CSU has some of the greatest people I have ever met in my life. Professors are friendly and thought-provoking, students are very sociable, and the scenery is amazing. While these all make CSU worthwhile, it reminds me of a hot club where you either have to A) know the bouncer or B) have to know a secret door in a creepy alley to get to. Counseling at CSU is the opposite of the faculty and students. They are not friendly, not cooperative, and seem unwilling to help students. The school is great, but the structure of the counseling department is like the DMV.
Roughly 28,000 students attend Colorado State, making it around the same size as Virginia Tech. It offers more than 200 undergraduate and graduate programs, with 65 disciplines for Bachelor's degrees. For me, CSU size is just a shade too small. If it had 40K to 50K, I think I could spread my wings a little more. It's a give and take relationship, so I'll take the good people over more people.
The campus at CSU is absolutely stunning. It's wide open with tall trees and the Rocky Mountains staring you in the face. You can breath on campus and actually have a relaxing stroll in between classes. In 1995 a flood rocked CSU damaging the majority of our buildings. Because of this, CSU had to upgrade and renovate all of structures including our library, lecture hall, and student center. Everything on campus seems brand spankin' new.
Fort Collins is the fifth largest city in Colorado with nearly 120,000 people. Last year it was voted the #1 city in America by Money Magazine. Culturally, Fort Collins is a college town. The average age of a Fort Collins resident is 28.2 years, so we are a relatively young town. We have 652 restaurants, six movie theaters, 30 bars, 19 golf courses and 13 ski resorts in our area. This allows for students to do whatever they want for extracurricular activities. Last weekend I went up to Breckinridge for a day of skiing, came back and had dinner at my favorite restaurant, went to Old Town for some bar-hopping and saw a movie the next day to relax. Not too shabby.
Even though CSU is a quaint, smaller campus, we have our drama. Consider us the Laguna Beach of university. Of course there was the tragic death of Samantha Spady. She was in my social circle and I knew a majority of the Sigma Pi's who found her. This rocked our campus and was a dose of reality. The school pulled together and now we party responsibly. We have RamRide, a designated-driver taxi service. We have people that hand out water bottles outside of bars and parties. Everyone looks out for each other.

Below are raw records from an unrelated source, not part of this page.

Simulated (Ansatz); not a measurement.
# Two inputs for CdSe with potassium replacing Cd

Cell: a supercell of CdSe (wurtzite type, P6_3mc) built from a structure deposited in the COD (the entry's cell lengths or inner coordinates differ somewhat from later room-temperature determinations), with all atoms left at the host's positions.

The other recent controversy that hit campus and made national headlines was our editorial section in our school paper The Collegian. After the "don't tase be bro," incident in Florida, our editor of the school paper thought it would be cute to have the entire editorial section read in large print: "Taser This: Fuck Bush." It was a cool, fall Friday morning when I sat down in my first class, peeled the paper open, to see those four words. While I agree with the statement, my journalism degree now was as attractive as Rosanne Arnold and Rosie O'Donnell going at it in a baby pool full of mash potatoes. This made CNN, Fox News and just about every major publication in the nation. We were trounced and bashed for the majority of it, with some liberals backing our first amendment rights. My professor for Online Journalism at the time was also the liaison between student media and the big whigs on campus. Let's just say he aged about ten years in one semester.
One thing will always be a constant at Colorado State University: Our pride. We all think we have a good thing going here at CSU and will protect and defend that until we are green and yellow in the face. One experience that best conveys this is when the entire student population moseys on down to Denver to meet our archnemesis CU at Mile High Stadium. Everyone really shows their school spirit and goes ballistic. The atmosphere at a CU/CSU game is something that I will never forget.